PARIS—Crédit Agricole SA, a giant French bank facing mounting losses in Greece, said Tuesday it is redoubling efforts to get help from an unlikely source: the Greek central bank.
Crédit Agricole bought Emporiki Bank of Greece SA in 2006, part of an ill-fated strategy to expand into fast-growing markets. The acquisition saddled the French lender with billions of euros in losses and is one reason its shares have plunged more than 70% over the past year.
At Crédit Agricole’s annual meeting Tuesday, held underneath Paris’s iconic Louvre museum, a parade of shareholders yelled at executives about their Greek problems. “It’s a management mistake, you need to own up to it,” one said, drawing cheers.
In another challenge, the regional lenders that own most of Crédit Agricole are increasingly complaining to the bank’s management about the Greek losses, according to people familiar with the matter.
In its latest attempt to draw a line under the carnage, Crédit Agricole Chief Executive Jean-Paul Chifflet told shareholders Tuesday that he has renewed a request for Emporiki to be allowed to borrow from the Greek central bank’s emergency-loan program. That would help the French parent recoup some of the billions of euros it has loaned its Greek unit.
Over the past year, Crédit Agricole has lodged numerous similar requests to borrow from the Greek central bank’s so-called Emergency Liquidity Assistance, or ELA, program. Greek banks have borrowed about €54 billion under the program, making it a primary source of cash since the banks were locked out of normal funding markets. The ELA loans are attractive because the Greek central bank accepts lower-quality assets as collateral for the loans compared to what the European Central Bank accepts.
But the Bank of Greece has repeatedly rejected Crédit Agricole’s previous applications, and there is little reason to think that will change. The reason: Unlike Greece’s other cash-starved banks, Emporiki has a deep-pocketed French parent that can keep lending to its Greek subsidiary, according to people familiar with the matter.

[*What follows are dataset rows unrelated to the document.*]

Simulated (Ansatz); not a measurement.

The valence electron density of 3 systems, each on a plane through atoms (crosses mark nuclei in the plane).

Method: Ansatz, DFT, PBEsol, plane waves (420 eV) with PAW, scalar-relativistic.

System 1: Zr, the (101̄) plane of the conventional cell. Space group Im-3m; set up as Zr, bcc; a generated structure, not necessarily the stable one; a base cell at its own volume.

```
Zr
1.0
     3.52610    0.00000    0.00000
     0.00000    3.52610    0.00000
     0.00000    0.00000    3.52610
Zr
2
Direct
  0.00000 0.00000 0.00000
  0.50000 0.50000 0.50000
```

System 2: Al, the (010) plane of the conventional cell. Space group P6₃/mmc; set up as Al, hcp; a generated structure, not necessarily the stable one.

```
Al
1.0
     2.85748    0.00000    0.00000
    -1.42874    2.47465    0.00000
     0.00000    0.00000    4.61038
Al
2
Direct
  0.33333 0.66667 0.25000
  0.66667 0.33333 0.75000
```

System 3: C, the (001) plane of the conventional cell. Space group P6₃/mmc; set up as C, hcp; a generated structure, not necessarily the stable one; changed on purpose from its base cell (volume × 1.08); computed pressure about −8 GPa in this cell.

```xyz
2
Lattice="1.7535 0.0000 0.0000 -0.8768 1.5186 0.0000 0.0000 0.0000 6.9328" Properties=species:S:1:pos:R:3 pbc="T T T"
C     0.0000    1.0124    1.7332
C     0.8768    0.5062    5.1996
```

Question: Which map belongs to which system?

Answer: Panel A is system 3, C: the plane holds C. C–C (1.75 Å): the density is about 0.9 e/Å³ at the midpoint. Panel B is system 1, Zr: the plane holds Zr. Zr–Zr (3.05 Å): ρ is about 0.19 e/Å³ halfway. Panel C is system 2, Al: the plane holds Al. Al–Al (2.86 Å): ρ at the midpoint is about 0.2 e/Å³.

The rejections have sparked a months-long feud between Crédit Agricole and the Bank of Greece. Executives at Crédit Agricole argue they are being discriminated against for being a foreign bank, according to other people familiar with the matter.
The CEO of France’s Société Générale SA, Frédéric Oudéa, waded into the dispute Tuesday. “I don’t see why there should be discrimination between Greek banks held by foreigners and Greek banks held by Greek interests,” he said on French radio.
In an odd twist, the governor of the Bank of Greece, George Provopoulos, was Emporiki’s CEO until shortly after Crédit Agricole bought the bank. As the dispute with Crédit Agricole escalated, some bank executives grumbled privately that Mr. Provopoulos’s history with Emporiki explains why he wouldn’t let the bank access the ELA, according to the people familiar with the matter.
A Bank of Greece official strongly denied that. The official said Mr. Provopoulos left Emporiki on good terms and that the refusal to let Emporiki borrow is based purely on its French parent’s ability to keep lending.
A Bank of Greece spokesman declined to comment Tuesday on Crédit Agricole’s latest request to tap the ELA.
Mr. Chifflet on Tuesday tried to calm investors. “I understand your worries and your distress, I am aware of the difficulties and the disappointment that this crisis situation creates,” he said. “But the current [share] price does not represent the group’s intrinsic value.”
Crédit Agricole shares climbed 4.7% Tuesday in a broad rally sparked by hopes that European leaders meeting Wednesday will soften the bite of austerity on the euro zone’s troubled economies and debate bolder, more controversial measures.
If Greece leaves the euro zone, as some experts think is increasingly likely, Crédit Agricole could face another €8 billion in losses, according to JPMorgan Cazenove analysts. As a result, “we do not feel comfortable with” Crédit Agricole’s capital levels, the analysts said.
Credit Agricole’s core Tier 1 ratio, a key gauge of its capital strength, stood at 10.9% as of March 31, above regulatory requirements.
The heads of several of the French regional banks that together own 54% of Crédit Agricole recently have been complaining to the bank’s management that they no longer want “to pay for Credit Agricole’s mistakes” in Greece and should be more involved in decision-making, according to a senior bank executive.
Nevertheless, the regional banks pledged at Tuesday’s meeting to continue supporting Crédit Agricole.